The Roles We Play, Sabba Khan, book review: ‘Laden with paradox and rich in nuance’

Author Sabba Khan. Photograph: BOBBA

A familiar legacy of immigration is a sense of never fully belonging, either to where one leaves or to where one arrives.

Leaving is dissociation, and arrival is so seldom followed by that easy connection with one’s new home that is the privilege of the rooted.

As many children of immigrants know, the tumult of expatriation – mixed as it invariably is with wonder and excitement – can travel onward through generations.

The Roles We Play by Sabba Khan is both a meditation on this collective inherited trauma, and a deep dive into the personal experience of an exceptional woman.

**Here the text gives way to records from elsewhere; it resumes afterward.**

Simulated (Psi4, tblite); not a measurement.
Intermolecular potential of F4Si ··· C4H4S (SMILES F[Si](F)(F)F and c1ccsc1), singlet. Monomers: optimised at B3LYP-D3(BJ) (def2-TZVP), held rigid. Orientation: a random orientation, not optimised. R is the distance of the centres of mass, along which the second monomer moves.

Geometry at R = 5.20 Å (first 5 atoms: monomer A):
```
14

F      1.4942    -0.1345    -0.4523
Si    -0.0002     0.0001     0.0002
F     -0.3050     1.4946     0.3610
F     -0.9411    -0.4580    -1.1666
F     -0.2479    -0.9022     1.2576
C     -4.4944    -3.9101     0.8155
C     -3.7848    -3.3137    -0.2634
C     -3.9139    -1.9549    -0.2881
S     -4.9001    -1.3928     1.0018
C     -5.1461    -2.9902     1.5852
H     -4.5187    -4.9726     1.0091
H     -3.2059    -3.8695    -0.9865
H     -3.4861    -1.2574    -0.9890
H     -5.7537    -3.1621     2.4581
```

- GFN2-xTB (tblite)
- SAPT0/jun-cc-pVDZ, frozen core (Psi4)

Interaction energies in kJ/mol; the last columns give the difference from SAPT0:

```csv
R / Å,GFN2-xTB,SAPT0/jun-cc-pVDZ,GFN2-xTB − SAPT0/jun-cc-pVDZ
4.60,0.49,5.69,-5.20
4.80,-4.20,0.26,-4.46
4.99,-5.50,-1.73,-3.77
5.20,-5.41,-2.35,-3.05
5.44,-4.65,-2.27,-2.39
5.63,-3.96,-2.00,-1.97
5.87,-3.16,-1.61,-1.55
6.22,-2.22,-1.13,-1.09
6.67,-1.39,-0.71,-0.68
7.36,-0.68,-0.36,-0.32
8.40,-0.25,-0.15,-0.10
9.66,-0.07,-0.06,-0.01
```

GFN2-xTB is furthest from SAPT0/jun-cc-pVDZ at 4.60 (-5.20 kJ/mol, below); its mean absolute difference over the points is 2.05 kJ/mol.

The book, described as a ‘graphic memoir’, is at one level the story of its author, an architect from East London whose parents emigrated from Azad Kashmir in Pakistan. Having taken off her headscarf and married a white Englishman, she is coming to terms with who she is.

Through a combination of graphic art and text, Khan unravels the tensions that haunt her: her relationship with a possessive mother; her religious belief; duty to family and to self; the struggle between belonging and individuality.

Growing up in multicultural Newham, these stresses and strains only became fully apparent to Khan when she went to university and then sought to find a professional niche in the fiercely competitive world of architecture. Her success is testimony to the safe navigation of a cultural obstacle course, but the path was fraught with self-doubt and pain.

At another level, the book is a work of narrative sociology, for Khan clearly sees her experience as being emblematic of the large number of British Asians who find themselves caught between cultures, value systems and competing sets of expectations.

Tackling big questions such as the hierarchy of needs and free will versus cultural determination, the text veers between styles; some passages have an academic flavour, others are far more poetic, and several largeish chunks are styled in conventional graphic novel form.

This makes The Roles We Play somewhat challenging to characterise; but unclassifiability is perhaps a fitting attribute of a volume so laden with paradox and so rich in nuance.

The Roles We Play by Sabba Khan is published by Myriad Editions. ISBN: 978-1-912408- 30-6. RRP: £18.99.